The quality of the goods rises, increasing the cost of the goods. This price increase is not a result of inflation.
Substitution of goods that are cheaper with goods that are considered to be more expensive.

The Paasche Price Index is used to measure the general price level, the cost of living in the economy and calculate inflation.

An advantage of using the Paasche Price Index is that it considers consumption patterns using current quantities. It is also not upward bias like the Laspeyres is with price increases.

The disadvantage of the Paasche Price Index is that it uses data on current quantities, which can be difficult to collect. It is also on the pricier side when compared to the Laspeyres Price Index.

Opposite the Laspeyres Price Index, the Paasche Price Index tends to underestimate price changes. This is because the index already reflects changes in consumption patterns when consumers respond to changes in price.

Lastly, we have the Fisher Price Index, considered the best of the three indices.

Another name for the Fisher Price Index is the real index. This name perfectly describes the Fisher Price Index because of how it corrects for both biases in the two other indices.

Fisher's Ideal Price Index corrects for the upward bias of the Laspeyres Price Index and the downward bias of the Paasche Price Index.

It does this by taking the geometric average of both indices. For example, Fisher's Ideal Price Index uses current and base year quantities as weights.

Although the Fisher Price Index was created to eliminate the biases of the other indices, it still has some disadvantages. Fisher’s Ideal Price Index is slightly more complex to construct than the Laspeyres and Paasche Price Index.

The quantities of the future years must be forecasted; with an index like Laspeyres, this isn’t necessary. Therefore, only future prices need to be forecasted.

Example for the fisher price index

Below is an example of a hypothetical economy.

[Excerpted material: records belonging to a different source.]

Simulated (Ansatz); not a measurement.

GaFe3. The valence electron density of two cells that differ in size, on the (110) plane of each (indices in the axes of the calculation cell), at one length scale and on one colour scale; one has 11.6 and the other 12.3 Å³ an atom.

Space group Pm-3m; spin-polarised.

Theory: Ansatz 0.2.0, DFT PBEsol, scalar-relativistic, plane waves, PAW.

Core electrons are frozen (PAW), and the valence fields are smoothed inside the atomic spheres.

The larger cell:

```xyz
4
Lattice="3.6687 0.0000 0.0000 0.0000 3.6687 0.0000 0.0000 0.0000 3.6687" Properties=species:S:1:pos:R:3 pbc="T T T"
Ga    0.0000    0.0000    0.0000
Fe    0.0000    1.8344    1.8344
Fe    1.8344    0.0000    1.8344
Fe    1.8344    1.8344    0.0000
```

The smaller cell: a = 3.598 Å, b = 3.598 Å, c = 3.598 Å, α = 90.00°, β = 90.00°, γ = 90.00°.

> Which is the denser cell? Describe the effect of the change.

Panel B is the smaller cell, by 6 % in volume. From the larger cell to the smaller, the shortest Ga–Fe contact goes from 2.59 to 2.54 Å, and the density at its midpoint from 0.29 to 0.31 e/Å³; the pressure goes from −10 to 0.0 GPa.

In this example, the price and quantity will change depending on the year (year 0, year 1, year 2). Year 0 is designated as the base year.

Year 0:

As said above, Year 0 is the base year, so all the price indexes for that year will be 100. The calculations are shown below:

Year 0
Year 0	Item X	Item Y	Item Z
Price	$1.25	$2.50	$1.75
Quantity	18	12	27
Value	$19.25	$14.50	$28.75

Laspeyres Price Index = (($19.25 + $14.50 + $28.75) / ($19.25 + $14.50 + $28.75)) * 100 = 100

Paasche Price Index = (($19.25 + $14.50 + $28.75) / ($19.25 + $14.50 + $28.75)) * 100 = 100

Fisher Price Index = (100 * 100)^(0.5) = 100

Year 1:

Remember from above that Laspeyres Price Index uses observation prices and base year quantities in the numerator, and then in the denominator, it uses base year prices and quantities:

Year 1
Year 1	Item X	Item Y	Item Z
Price	$1.55	$3.40	$1.75
Quantity	14	17	30
Value	$15.55	$20.50	$31.75

Laspeyres Price Index = (($1.55*18)+($3.40*12)+($1.75*27)) / ($19.25 + $14.50 + $28.75)) * 100 = 185.52

Remember that the Paasche Price Index uses observation price and quantities in the numerator and base year price and quantities in the denominator:

Paasche Price Index = (($15.55 + $20.40 + $31.75) / ($19.25 + $14.50 + $28.75)) * 100 = 108.32

Fisher Price Index = (185.52 * 108.32)^(0.5) = 141.76

Year 2:

Remember from above that Laspeyres Price Index uses observation prices and base year quantities in the numerator, and then in the denominator, it uses base year prices and quantities:

Year 2
Year 2	Item X	Item Y	Item Z
Price	$1.75	$3.50	$1.90
Quantity	19	15	34
Value	$20.75	$18.50	$35.90

Laspeyres Price Index = (($1.75*18)+($3.50*12)+($1.90*27)) / ($19.25 + $14.50 + $28.75)) * 100 = 199.68

Remember that the Paasche Price Index uses observation price and quantities in the numerator and base year price and quantities in the denominator:

Paasche Price Index = (($20.75 + $18.50 + $35.90) / ($19.25 + $14.50 + $28.75)) * 100 = 120.24

Fisher Price Index = (199.68 * 120.24)^(0.5) = 154.95

Below is a summary of how the Laspeyres, Paasche, and Fisher Price Indices differ each year:

Summary
Price Index	Year 0	Year 1	Year 2
Laspeyres	100.00	185.52	199.68
Paasche	100.00	108.32	120.24
Fisher	100.00	141.76	154.95

As we can see in the table and explained above, Fisher’s Ideal Price Index falls in the middle of the Laspeyres and Paasche Price Indices.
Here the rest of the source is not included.